Skip to content

noisy_transformer_masking_model

Classes:

Name Description
NoiseMaskedNoisyTransformerModel

A [NoisyTransformerModel][stainedglass_core.model.NoisyTransformerModel] that adds noise to a portion of the inputs, excluding

NoiseMaskedNoisyTransformerModel

Bases: NoisyModel[CausalModelT, NoiseLayerP, NoiseLayerT]

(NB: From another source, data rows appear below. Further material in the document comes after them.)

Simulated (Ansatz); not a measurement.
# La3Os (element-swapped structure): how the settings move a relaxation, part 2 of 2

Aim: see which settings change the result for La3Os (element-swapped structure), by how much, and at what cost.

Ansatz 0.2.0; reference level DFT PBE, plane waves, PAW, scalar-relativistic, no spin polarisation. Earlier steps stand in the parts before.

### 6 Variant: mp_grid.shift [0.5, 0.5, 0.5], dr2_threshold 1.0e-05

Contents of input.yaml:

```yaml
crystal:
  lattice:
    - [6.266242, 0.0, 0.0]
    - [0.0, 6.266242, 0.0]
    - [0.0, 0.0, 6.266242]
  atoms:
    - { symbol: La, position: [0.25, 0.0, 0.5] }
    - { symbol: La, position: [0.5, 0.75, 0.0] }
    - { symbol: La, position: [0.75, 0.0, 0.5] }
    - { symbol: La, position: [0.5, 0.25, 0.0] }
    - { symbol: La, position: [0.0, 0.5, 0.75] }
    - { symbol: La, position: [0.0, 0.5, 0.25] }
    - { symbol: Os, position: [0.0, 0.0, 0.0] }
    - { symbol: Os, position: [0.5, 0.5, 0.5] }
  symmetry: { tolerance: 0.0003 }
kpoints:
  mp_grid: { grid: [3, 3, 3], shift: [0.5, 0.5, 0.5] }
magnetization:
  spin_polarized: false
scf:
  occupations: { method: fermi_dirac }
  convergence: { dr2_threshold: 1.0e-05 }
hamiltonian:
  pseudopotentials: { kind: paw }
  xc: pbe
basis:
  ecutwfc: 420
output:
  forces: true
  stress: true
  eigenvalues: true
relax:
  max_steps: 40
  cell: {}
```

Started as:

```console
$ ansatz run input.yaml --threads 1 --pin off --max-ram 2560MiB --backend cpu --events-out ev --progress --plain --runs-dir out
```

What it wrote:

A [NoisyTransformerModel][stainedglass_core.model.NoisyTransformerModel] that adds noise to a portion of the inputs, excluding any special tokens.

Parameters:

Name Type Description Default

noise_layer_class

Callable[NoiseLayerP, NoiseLayerT]

The type of noise that is added to the given model.

required

base_model

CausalModelT

The model to add noise to.

required

target_layer

str | None

Name of the layer whose output noise will be added to. A submodule of the model may be specified by providing the .-delimited name, e.g. features.0.conv.1.2 (default: 'input').

None

target_parameter

str | None

If the target layer is the input, the keyword parameter to which noise is added (default: None). By default, noise is added to the first positional parameter of the model's forward method.

None

truncated_layer_index

int | None

The layer index to truncate the model at.

None

*args

args

Positional arguments to the noise_layer_class.

required

**kwargs

kwargs

Keyword arguments to the noise_layer_class.

required

Methods:

Name Description
__init__
distillation_context

Prepare the base model to facilitate distillation training by applying losses over the transformed and non-transformed

forward

Call the base_model, applying the noise_layer to the target_parameter or target_layer output.

generate

Generate sequences of token ids using transformed embeddings.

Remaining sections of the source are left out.